Shiosoba Jiku is a shio (salt) ramen specialist tucked into a residential pocket of Takaido-Higashi in Suginami, about a 12-minute walk from Takaido Station on the Keio Inokashira Line. It opened in 2023, was named a Bib Gourmand in the MICHELIN Guide Tokyo 2025, and kept the listing in the 2026 edition — two years running. The kitchen uses no chicken and no pork: the clear salt broth is built entirely from seafood dashi, centred on kombu (kelp) and niboshi (dried sardines).

What kind of shop it is

The shop is run by Masashi Wada, a former tempura chef. Both the MICHELIN Guide's own listing and a Yahoo! News Expert report describe how a bowl of shio soba he ate while touring the Seto Inland Sea on his late father's motorcycle set him on a self-taught path into ramen. He makes the noodles himself in an in-house noodle workshop on the second floor: straight noodles cut from "Soryoku", a domestic wheat blend led by the Hokkaido variety Yumechikara.

The broth is made without chemical seasonings: kombu and niboshi are cold-steeped from the previous day, then drawn out for about two hours before opening while the pot is held just short of a boil. "We work with seafood dashi only — no chicken, no pork," Wada explained to the magazine Otona no Shumatsu (February 2026 issue).

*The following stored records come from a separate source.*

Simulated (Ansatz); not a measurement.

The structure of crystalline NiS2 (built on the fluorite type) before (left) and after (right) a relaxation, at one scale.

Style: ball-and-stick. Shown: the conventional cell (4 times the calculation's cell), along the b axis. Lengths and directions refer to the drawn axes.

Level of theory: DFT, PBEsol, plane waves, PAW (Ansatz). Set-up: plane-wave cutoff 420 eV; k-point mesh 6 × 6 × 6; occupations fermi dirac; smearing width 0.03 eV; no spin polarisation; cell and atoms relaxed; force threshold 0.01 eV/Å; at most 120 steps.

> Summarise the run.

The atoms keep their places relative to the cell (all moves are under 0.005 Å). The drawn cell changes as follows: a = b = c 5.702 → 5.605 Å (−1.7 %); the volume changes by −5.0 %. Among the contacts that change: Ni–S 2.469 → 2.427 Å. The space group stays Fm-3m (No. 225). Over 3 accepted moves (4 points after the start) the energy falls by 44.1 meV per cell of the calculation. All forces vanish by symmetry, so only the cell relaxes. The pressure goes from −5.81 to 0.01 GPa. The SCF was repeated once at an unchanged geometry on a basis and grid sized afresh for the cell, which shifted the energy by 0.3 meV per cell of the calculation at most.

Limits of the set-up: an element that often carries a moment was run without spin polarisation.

Seating is a single V-shaped counter, so the room is compact. Despite the location well away from the station, several local outlets report that a queue often forms before opening.

What to order

The signature bowl is the tokusei shio soba (special salt soba, ¥1,450 as of July 2026): clear salt broth topped with three kinds of meat — including pork shoulder chashu and low-temperature-cooked Oyama chicken — a chicken tsukune (meatball) studded with soft cartilage, and menma (fermented bamboo shoots). An ajitama (seasoned soft-boiled egg) is not part of the bowl; it is ordered separately as a ¥150 topping. A plain shio soba and extra toppings are also available, but prices are revised from time to time, so check the board in the shop.

The other pillar of the menu is the ura-shoyu soba — a "hidden", off-menu-style soy sauce bowl served on Fridays, Saturdays and Sundays only. If soy sauce is what you came for, line your visit up with one of those days.

Tips for visiting

The shop serves lunch only, 11:30–15:00, and closes as soon as the broth or noodles run out. It is closed on Mondays (open when Monday is a public holiday). With a short service window and a sell-out finish, arriving around opening time is the surest approach.

It is roughly a 12-minute walk from Takaido Station, and there is no dedicated car park — use a nearby coin parking lot if you drive.